In the age of Reddit intellectuals and X (formerly Twitter) rage-baiters, I couldn’t help but connect the dots of today’s anonymous educated society to the unnamed narrator of Fyodor Dostoevsky’s 1864 masterpiece novella “Notes from Underground.” In his novella, Dostoevsky paints an absurd portrait of an eternal archetype still seen online today: the asocial, educated egoist.
“Notes from Underground” is broken into two parts. Part one (labelled “Underground”) is a manifesto of sorts, written during the narrator’s time “underground” and away from society. It details the narrator’s anti-reason and pro-suffering mentality among many other things. Though occasionally tedious and always ridiculous, “Underground” serves less as a coherent philosophical practice and more as a transcription of the inner workings of a faux-intellectual’s mind.
Part two (labelled “Apropos of the Wet Snow”) acts as a chronicle of events prior to the transcribing of “Underground.” These events, which include a hilariously petty attempt to bump into a police officer on the street, a dysfunctional dinner party and a lecture to a prostitute on the true nature of love, serve to highlight how pathetic the narrator truly is. Every small infraction on his ego, whether intellectual or status-related, is equivalent to a punch in the face. One particularly funny moment is a series of blows dealt by the narrator’s elderly servant, Apollon, which mainly consist of him simply existing as a quiet worker and staring at the narrator. With every blank stare, the narrator spirals deeper into a self-conscious whirlwind of humiliation, mainly because the stare serves as an act of defiance against the narrator’s weak attempts at control.
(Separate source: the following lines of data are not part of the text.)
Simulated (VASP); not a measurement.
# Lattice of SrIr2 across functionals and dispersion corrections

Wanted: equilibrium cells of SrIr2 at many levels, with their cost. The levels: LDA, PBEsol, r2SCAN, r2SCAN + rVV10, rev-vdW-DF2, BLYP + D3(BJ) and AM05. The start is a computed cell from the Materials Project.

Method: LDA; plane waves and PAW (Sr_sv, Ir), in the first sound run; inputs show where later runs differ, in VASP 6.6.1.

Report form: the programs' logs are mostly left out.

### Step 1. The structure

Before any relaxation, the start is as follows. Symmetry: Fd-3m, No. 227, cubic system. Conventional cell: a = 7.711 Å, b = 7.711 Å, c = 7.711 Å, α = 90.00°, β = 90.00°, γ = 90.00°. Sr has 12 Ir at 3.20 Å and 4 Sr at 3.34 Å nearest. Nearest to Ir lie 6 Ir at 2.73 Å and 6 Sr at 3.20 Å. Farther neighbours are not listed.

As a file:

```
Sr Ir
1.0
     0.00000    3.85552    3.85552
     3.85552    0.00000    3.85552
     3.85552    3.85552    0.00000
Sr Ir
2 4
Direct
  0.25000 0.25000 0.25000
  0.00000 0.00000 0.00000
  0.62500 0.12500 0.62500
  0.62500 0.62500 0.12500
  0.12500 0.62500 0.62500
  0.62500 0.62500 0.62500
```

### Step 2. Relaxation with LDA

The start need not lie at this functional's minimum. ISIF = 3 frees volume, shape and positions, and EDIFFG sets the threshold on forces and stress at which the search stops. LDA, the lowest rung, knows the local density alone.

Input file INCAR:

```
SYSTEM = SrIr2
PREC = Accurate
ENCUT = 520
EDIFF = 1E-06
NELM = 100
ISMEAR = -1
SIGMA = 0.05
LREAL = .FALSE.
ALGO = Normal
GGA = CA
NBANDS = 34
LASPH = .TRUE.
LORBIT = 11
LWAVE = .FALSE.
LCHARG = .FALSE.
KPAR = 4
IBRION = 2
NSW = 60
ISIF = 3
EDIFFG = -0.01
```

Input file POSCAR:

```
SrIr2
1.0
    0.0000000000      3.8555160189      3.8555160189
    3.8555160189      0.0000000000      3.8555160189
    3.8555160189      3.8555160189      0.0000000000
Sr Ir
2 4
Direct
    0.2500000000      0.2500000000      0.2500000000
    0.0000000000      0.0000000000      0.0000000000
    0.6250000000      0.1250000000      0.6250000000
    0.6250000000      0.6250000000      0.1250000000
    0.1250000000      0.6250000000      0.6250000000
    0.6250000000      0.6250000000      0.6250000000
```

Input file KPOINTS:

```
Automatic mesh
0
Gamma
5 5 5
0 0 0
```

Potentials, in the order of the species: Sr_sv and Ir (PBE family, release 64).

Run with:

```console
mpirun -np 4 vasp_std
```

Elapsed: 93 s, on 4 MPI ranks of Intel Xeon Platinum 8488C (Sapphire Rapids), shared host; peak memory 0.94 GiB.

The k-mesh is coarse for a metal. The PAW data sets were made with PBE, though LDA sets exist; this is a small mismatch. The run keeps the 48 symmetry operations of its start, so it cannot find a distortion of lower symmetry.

The best moment of the novel comes in the final page when the narrator claims he does not wish to write anymore from “the Underground,” followed by an ellipsis. Below is a note from Dostoevsky to the reader explaining that the narrator couldn’t help but keep writing, but that Dostoevsky will end the book, since it “seems like a good place to stop.” By cutting off the narrator, Dostoevsky gets the last laugh, committing what may be the heaviest blow to the narrator’s ego in the whole book: Dostoevsky shuts the narrator up.
In the two sections, Dostoevsky paints a pitiful, though darkly comedic, picture of the male intellectual-narcissist. Though difficult to read at times due to how embarrassing the narrator’s attempts to appeal his intelligence to the reader are, I couldn’t put the novella down. On every page I saw something familiar; the narrator is replicated everywhere in 2026. Just open X for five minutes and you’ll see it in every comment section. In the ill-informed posts about world issues that cite studies that do not exist. In the political commentators who pull false statistics from thin air to prove their point. In college classrooms, where the students try to prove their knowledge to the professor, and where the professor demands that he be called “Doctor.”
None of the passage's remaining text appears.